The Rev. Dabney J. Carr, who has been deacon-in-charge of Bromfield Parish, Rappahannock County since last July, will be ordained as a priest on Saturday, May 27 by the Rt. Rev. Samuel B. Chilton, Suffragan Bishop of Virginia.
25 years ago
March 27, 1986
If Supervisor Nelson Lane has his way, “slob hunters” in Rappahannock County will face road blocks in the form of new local ordinances when deer season returns this fall. Mr. Lane was in Richmond last Friday for the game commission’s hearing on the “slob hunter” problem. After telling the commissioners of a 60-year-old widow who was shot by thugs who were hunting illegally, he ticked off a list of complaints.
James D. Russell of Sperryville was preparing his garden for spring planting. He started a fire in a barrel in his garden and then went to work. According to James, “I turned around and the fire had gotten away and was spreading fast. I tried to stop it but it just got out of control.” He left the scene and headed for Baldwin’s West End Shell Station to call the Sperryville Fire Department.
The Rappahannock County Garden Club met Wednesday, March 19, at the home of Mrs. John Hooff. Hostesses were Mrs. Hooff, Mrs. Robert Brents and Mrs. T. J. Pillar. Mrs. George H. Sharp, president, presided. Ribbons were awarded to Class I: blue, Mrs. Albert Doub; red, Mrs. Andrew Pennington, and yellow, Mrs. John Kreamer.
10 years ago
March 14, 2001
Fourteen Rappahannock County Public School teachers received good news recently when they learned they had been awarded grant funding from Headwaters, the Rappahannock County Public Education Foundation.
Art teacher Laurie Marshall, who will use her grant for a school and countywide combined mural project. Susan Fox and Janet Long for team building day T-shirts during the SCA May Fest.

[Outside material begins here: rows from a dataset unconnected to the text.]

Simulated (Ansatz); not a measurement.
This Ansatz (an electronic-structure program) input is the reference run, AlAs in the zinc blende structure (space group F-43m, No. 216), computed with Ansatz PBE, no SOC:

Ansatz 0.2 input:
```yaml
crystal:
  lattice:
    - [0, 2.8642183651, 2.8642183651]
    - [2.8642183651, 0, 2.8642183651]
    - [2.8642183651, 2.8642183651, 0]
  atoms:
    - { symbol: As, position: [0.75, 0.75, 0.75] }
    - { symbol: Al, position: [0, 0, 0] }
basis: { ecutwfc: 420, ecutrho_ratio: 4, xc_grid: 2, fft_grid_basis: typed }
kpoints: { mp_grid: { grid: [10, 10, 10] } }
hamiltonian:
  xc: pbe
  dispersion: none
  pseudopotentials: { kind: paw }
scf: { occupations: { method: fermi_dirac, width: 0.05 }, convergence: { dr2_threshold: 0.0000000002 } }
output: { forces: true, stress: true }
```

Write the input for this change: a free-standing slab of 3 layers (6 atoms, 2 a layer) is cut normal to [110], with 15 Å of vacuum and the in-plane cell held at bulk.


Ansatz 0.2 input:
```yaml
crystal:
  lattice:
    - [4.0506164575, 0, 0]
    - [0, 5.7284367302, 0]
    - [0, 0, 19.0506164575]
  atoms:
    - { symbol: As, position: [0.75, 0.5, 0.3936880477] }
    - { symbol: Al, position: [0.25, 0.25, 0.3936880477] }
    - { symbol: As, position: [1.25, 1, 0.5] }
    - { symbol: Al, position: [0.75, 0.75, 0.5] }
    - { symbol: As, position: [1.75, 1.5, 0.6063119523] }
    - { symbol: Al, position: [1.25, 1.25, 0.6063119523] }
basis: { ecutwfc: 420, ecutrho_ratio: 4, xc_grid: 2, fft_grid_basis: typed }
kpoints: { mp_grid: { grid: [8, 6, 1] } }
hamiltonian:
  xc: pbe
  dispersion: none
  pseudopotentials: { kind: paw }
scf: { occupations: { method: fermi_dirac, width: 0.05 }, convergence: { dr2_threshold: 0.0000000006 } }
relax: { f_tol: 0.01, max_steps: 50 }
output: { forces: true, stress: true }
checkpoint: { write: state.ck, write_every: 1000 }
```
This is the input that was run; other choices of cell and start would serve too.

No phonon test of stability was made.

As you travel west from Sperryville on U.S. 211 going to Luray before the park was established, there were homes and businesses on each side of the road from Beech Spring Church to Turn Bridge. This is the first sharp turn to the left as you start up the mountain. This was known as Atkins town. You would never realize this had been an active community when you travel the road today, but if you look closely with the leaves off, you can see some remnants of homes and stone fences. There were two churches, Beech Spring which is the Baptist Church outside the park and is still active today. Rev. Warren Corbin was the preacher there for many years. The Dunkard Church was close to the road and was a small church that met the needs for those who lived close by.
Rappahannock County High School (RCHS) student Aaron Price helps with the Native Plant Sanctuary behind the elementary school. The Sanctuary project was developed by RCHS parent Lorinda Bosch, and funded last February by a Headwaters mini-grant.